Every now & then, in this new blog, I share glimpses into my life. I think it helps anyone reading this to get a slight picture of me, where I’m coming from & why I am as passionate as I am regarding the things I write about. It’s funny that I keep so much of myself inside, because I’ve been told many times by people in my life that I talk way too much. I don’t think they realize this, but that actually hurts my feelings A LOT & makes me want to just keep my thoughts to myself, which is where this blog helps me. If the people who say they love me feel I am too intense, too overwhelming…well, they no longer need to worry about that. My feelings will now be just that, MY feelings. I have no intention of sharing any feelings with anyone that I am not asked to speak on. My answers will also be brief & to the point. I can no longer take having all my flaws shoved in my face on such a regular basis. Do these people really think that I am not aware of my issues & my shortcomings? PLEASE! I remind myself constantly, which is another issue I’m working on.
Back to my original thought. I am the person that is there if a friend or family member is in need, wants advice or just someone to listen to them vent about an issue they’re having. I care so deeply for the people I have chosen to have in my life & when they need me, I’m there, no questions asked.
I mentioned my closest girlfriend in a recent blog. She is struggling with prescription drug addiction. I have made myself completely available to her, when she needs to talk, if she needs help at her house, when she needs to cry about where her life went & how she got where she is. I have also been her 17-year-old daughters confidant, letting her vent her fears & frustrations towards her mother to be. I mostly listen, but do at times offer advice. I have also suggested that we form a united front against her mother’s illness & help get her out, as it is something that she wants & is ready to do.

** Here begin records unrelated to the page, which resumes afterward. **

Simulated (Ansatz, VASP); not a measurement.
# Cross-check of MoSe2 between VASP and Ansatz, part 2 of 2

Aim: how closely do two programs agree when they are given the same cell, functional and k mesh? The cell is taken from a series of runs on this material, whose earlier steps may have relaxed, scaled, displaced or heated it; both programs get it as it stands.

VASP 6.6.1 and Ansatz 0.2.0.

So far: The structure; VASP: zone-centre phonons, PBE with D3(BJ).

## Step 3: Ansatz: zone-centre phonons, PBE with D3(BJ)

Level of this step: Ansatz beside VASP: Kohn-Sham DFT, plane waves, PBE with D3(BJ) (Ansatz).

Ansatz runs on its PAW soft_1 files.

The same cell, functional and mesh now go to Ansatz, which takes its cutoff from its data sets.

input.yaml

I have found out in the past couple days that I have been utterly & completely betrayed by the daughter. I have been used, I have been lied to, my words have been twisted around to make me out to be a villain. I’m not even sure if I am in touch with my feelings over this. I have loved & cared for this girl for 17 years. I always thought we had a special bond. My heart is beyond broken, it is shattered. Yet at the same time, I am furious. I don’t want to be in her presence & when I am I can barely talk to her, if at all. Her mother, my friend, has asked me not to confront her, but to help HER help her daughter. I can NOT help this girl if what she has done is not confronted & dealt with first. I know they are mother & daughter & am WAY too reminded that this is a bond that I can’t possibly understand as I am not a parent myself. That in itself is a painful dig, as most who know me realize I would love to be or have been a mother.
If I’m going to be completely honest, with what I am witnessing, I see a long & difficult road ahead, full of pain. I fear I will be pushed away, cut off, tossed aside, disposed of. Why do I give SO much of myself to people who just take it & continue to make me their scapegoat. I have been stuck wearing this title with both my family & friends my entire life. It’s a title I do not deserve & quite honestly, it’s one I done allowing to be. I am not everybody’s bad guy.
I will continue to focus on my goal of drawing attention to the sickness of the publics obsession with celebrity, the lack of REAL news, no political accountability & flashing a HUGE spotlight on drug addiction! These are the things & the people I feel could use the love & support I have to give. This statement in no ways implies that I am soft or any sort of pushover. I am a street wise girl from Detroit. Not much shocks me anymore & it is nearly impossible to get over on me, except in the case of a certain 17 year old girl.
I don’t know what to do about the situation, but I can say that the door is closing & I don’t know if it can be reopened with her if major changes aren’t made IMMEDIATELY!